NCPA - National Center for Policy Analysis

Federal Taxing and Spending Benefit Some States

October 30, 2003

Some states feast at the expense of others, according to economist Scott Moody (Tax Foundation). Taxpayers know that the federal government uses tax and spending policy to redistribute money between income groups, but geographically based income redistribution is less known.

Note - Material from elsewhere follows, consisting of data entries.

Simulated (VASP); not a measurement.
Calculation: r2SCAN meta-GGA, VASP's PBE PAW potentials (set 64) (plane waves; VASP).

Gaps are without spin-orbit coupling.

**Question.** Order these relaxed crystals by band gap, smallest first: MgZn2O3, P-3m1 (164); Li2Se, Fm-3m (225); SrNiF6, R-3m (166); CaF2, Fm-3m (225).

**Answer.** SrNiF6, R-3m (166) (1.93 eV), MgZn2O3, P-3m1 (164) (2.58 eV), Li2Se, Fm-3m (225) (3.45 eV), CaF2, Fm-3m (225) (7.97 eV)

Moody compares the federal tax burden in each state with the Census Bureau's most recent data (2002) on federal spending in each state. The result is a ranking of which states got the best deal in 2002 from the federal government's tax and spending policies:

  • New Mexico benefited the most; the state received $2.37 in federal outlays for every $1.00 the state's taxpayers sent to the federal government.
  • Though not a state, the District of Columbia is the biggest beneficiary of federal spending; in 2002 it received $6.44 in federal outlays for every dollar its taxpayers sent the U.S. Treasury.
  • New Jersey had the lowest federal spending-to-tax ratio ($0.62) followed by Connecticut ($0.65), New Hampshire ($0.66), Nevada ($0.74), Massachusetts ($0.75) and California ($0.76).
  • Alaska raised its ratio the most over the past ten years as its federal spending increased from $1.26 to $1.91 for each dollar in taxes.
  • Colorado is the state where the ratio dropped most; its federal spending-to-tax ratio fell $0.28 from $1.06 in FY 1992 to $0.78 in FY 2002.

According to Moody, federal spending on defense and other procurement dollars are often funneled to the state of powerful congressmen. Also, state governments can grab more federal grant money by skillfully manipulating their spending to comply with federal regulations.